Ms. Angela Branco called it the dragon tunnel. As elementary students, we would get a peek into the darkness when she went to get extra colored paper. We peered down the long tunnel and questioned what could be inside.
Maybe a monster? Perhaps a secret world? Maybe just rats. Maybe even the home of our old art teacher, Jean Cendali. We shuddered at all the possibilities. It seemed small, cold, and dark. But was it?
What secrets hide in that tunnel full of old props and extra materials? As a restricted area in an old school, it holds many mysteries. How many stories have been written about a tunnel like this? Only a few people know its secrets.
The theater kids who lurk around at school past hours have seen things they will never share. They say they must get a prop but then they disappear. Where do they go? Do they get swallowed up by a hole of time? Or are they drained from rehearsing and simply going to nap? Rehearsals from 6 to 9 p.m. take a toll.

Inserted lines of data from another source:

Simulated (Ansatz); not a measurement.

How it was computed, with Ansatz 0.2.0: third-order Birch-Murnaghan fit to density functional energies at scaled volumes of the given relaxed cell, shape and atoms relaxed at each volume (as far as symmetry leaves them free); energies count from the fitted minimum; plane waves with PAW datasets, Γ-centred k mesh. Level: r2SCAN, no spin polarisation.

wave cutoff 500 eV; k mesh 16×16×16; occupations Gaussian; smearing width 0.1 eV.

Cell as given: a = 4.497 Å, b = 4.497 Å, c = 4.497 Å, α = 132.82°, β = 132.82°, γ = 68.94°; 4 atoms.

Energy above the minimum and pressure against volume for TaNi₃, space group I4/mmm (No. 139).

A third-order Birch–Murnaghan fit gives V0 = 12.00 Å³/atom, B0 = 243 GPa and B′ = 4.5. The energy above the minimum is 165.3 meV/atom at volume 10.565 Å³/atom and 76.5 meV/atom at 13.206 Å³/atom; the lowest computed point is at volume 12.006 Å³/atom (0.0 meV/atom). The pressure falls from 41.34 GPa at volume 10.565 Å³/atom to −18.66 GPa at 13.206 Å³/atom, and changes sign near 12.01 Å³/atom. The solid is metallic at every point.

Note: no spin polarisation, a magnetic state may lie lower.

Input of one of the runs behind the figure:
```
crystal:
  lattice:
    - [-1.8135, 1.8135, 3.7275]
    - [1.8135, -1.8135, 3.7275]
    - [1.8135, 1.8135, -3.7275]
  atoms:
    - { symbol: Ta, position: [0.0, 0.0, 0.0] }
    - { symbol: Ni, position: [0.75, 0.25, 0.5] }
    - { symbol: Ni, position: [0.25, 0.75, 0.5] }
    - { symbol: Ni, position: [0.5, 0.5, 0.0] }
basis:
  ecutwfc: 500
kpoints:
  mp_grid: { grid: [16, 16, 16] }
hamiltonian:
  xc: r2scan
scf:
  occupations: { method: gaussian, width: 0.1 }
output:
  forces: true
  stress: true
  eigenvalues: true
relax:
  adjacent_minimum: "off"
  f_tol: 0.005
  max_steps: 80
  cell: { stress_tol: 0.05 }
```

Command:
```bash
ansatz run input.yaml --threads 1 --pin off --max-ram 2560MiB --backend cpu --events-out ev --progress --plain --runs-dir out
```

The tunnel can’t just go on forever. So what’s at the end? Is that where they store the expensive computers, or maybe the delicious food? It could just be a cold cement wall, but there’s no fun in that. There at least has to be one French toast stick.
Maybe teachers will go there during their break. In a single-file line, with the first teacher leading, red folder in hand, they wind down the twists and turns until they meet the end, where a huge lounge room awaits, full of all the bean bag chairs that we only dreamed of as elementary students. To think that the teachers may have all of that and are hiding it from us!
Maybe nobody has truly traveled through all the tunnels yet. Maybe there is an explorer among us that we can crown king of the tunnels— or maybe just king of the rats. They can film a Haldane version of Indiana Jones instead of having the tops of our heads filmed for the new “Knives Out” movie.
Haldane Monsters Inc. would be a movie any student could see. A big, fluffy blue monster walks through a door and ends up in a school’s secret, restricted tunnels. No Haldane student has seen any signs, but there is still hope. Maybe a kid picked up some blue fur from the ground and thought it was a middle schooler just dying their hair blue again. Everyone had a dyed hair phase. Maybe we should go deeper. It’s really deep. Into depths no Haldane student has ventured before.
Do the tunnels wind, or do they curve slowly? Is it all darkness, or is there light? Maybe even those LED lights. What color do you think they would be? Red?
How long ago were they built? In 6th grade, maybe we should have traveled through the tunnels instead of going to the MET. We might have found some artwork or a huge garden with butterflies.
We will keep wondering. Maybe it’s about time the Haldane Administration told us the truth. What is going on in the tunnels under Haldane?